They say he is a flash in the pan, the darling of disaffected independents, the tea party's dream, a Clinton plant or the right wing's narcissistic alternative to Barack Obama.
Folks, it's not that difficult. For many Americans — who knows what percentage? — the Republican Party is not an antidote to President Obama's seven-year wrecking ball.
They look at the GOP and occasionally see strong rhetoric but mostly observe a lack of inspiration, energy and any sense of urgency about the current state of affairs. They recall that when Republicans didn't have control of Congress, they asked for patience until they recaptured the House. In the meantime, we were not supposed to rock the boat and jeopardize the upcoming elections.

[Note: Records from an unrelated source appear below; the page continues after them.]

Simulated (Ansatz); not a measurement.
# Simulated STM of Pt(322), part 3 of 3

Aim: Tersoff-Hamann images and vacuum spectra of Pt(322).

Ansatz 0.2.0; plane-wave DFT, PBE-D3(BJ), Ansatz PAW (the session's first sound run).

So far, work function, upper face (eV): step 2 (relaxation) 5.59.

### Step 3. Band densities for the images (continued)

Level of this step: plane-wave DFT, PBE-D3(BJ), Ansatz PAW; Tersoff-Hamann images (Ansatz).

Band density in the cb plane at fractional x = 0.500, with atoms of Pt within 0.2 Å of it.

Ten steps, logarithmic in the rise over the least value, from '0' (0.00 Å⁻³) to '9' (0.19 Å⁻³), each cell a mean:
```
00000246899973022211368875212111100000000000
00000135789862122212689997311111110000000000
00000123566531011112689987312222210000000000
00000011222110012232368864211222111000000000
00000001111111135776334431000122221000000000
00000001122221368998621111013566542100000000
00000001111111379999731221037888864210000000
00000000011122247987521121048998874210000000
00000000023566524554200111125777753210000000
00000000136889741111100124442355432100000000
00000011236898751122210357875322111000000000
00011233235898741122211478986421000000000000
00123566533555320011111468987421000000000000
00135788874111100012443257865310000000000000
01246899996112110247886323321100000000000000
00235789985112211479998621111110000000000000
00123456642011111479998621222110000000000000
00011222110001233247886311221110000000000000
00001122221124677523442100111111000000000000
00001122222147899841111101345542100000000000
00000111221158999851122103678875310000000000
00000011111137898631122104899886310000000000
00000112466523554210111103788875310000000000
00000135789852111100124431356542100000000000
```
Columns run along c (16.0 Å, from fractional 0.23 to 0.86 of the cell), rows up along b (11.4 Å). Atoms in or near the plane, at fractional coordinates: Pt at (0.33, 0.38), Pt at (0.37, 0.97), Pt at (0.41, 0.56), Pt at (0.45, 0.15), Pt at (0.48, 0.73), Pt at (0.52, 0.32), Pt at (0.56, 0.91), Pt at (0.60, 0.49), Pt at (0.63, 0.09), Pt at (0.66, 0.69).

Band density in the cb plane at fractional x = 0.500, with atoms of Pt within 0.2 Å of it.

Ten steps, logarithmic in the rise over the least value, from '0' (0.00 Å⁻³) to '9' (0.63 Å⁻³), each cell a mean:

Since winning back Congress, they've offered a similarly tired excuse: We don't have control of the presidency. Just wait until 2016, and we'll really turn things around. But for now, let's be calm.
Calm? What is there to be calm about?
Those living outside the Beltway wonder why there isn't universal horror over the $18 trillion debt and $100 trillion of unfunded liabilities threatening our kids' future, the gutting of our military, the government's destruction of the world's best health care system, the assault on American businesses and the energy industry, Obama's runaway Environmental Protection Agency, his managed invasion of our borders, his war on Christians' religious liberty, his mistreatment of Israel, the Iran deal, and the government's funding a notorious abortion factory.
It's true; Republicans don't have control of the executive branch. But that doesn't mean they have no power. They have the power of the purse. They didn't have to forfeit their constitutional power on the nuclear arms deal with Iran.
Obama hasn't had the power to do many of the things he's done, either — from granting selective exemptions on Obamacare to granting amnesty to "Dreamers" — but nothing has stopped him.
Likewise, the same-sex marriage lobby didn't have anywhere close to a majority when it started bullying its way toward societal and legal legitimacy, but it proceeded fearlessly. And it got results.
Even if you believe that Republicans have no power, is that any excuse for their always having their tail between their legs? Some see little evidence that the Republican Party believes in its own ideas anymore.
But that's not the case with Donald Trump.
Trump is standing up, shaking his fist at the Beltway elite and saying he is tired of the intentionally managed decline of America and the impotence and apparent indifference of Republicans. In contrast with much of the GOP ruling class, he is high-energy, is in your face, has no tolerance for excuses and is vigorously proud of America. He refuses to take no for an answer, unlike most Republicans, with a few notable exceptions, who seem to lust after any excuse for inaction and avoid confrontation at all costs. Trump may get more slack because he's an outsider, but it's time that our risk-averse people took some chances themselves.
Trump is filling a void, which he couldn't do if one didn't exist. Like him or not, he is shaking things up, sounding an alarm and showing other candidates what appeals to voters.
Some look at establishment Republicans and see those comfortable with Obamacare lite. They pretend to favor full repeal but in the end will only tweak it. They say they're fierce free-marketers, but they'll barely reform the tax code. They acknowledge that entitlements are bankrupting us, but they don't have the guts to make the case for restructuring them. They promise to cut government spending, but they think that means shaving pennies off the rate of increase. They say they'll protect the borders, but they spend half their time trying to prove they're not xenophobes.
When Ronald Reagan was vying for the Republican nomination, he didn't muzzle himself for fear of scaring off moderates. He said what he believed. Leadership is presenting ideas you believe in and selling them even to a minority. It is not keeping your powder dry until the next election. Do you ever see the wildly successful left doing that?
Trump is showing leadership, whether or not you like him or believe in his authenticity or his ideas. Before you complain too much about him, you should ask yourself what his success says about the establishment's prescription of sitting on our hands and biding our time.
Trump is hardly my first choice, but he is doing a lot of good right now, including showing the value of confidently presenting your ideas and how "making America great again" is a message that still strongly resonates with voters.
Let's quit spending so much time worrying about Trump and focus on regaining confidence in our own ideas and presenting them to the American people.
David Limbaugh is a writer, author and attorney. His latest book is "Jesus on Trial: A Lawyer Affirms the Truth of the Gospel." Follow him on Twitter @davidlimbaugh and his website at www.davidlimbaugh.com. To read features by other Creators Syndicate writers and cartoonists, visit the Creators Syndicate Web page at www.creators.com.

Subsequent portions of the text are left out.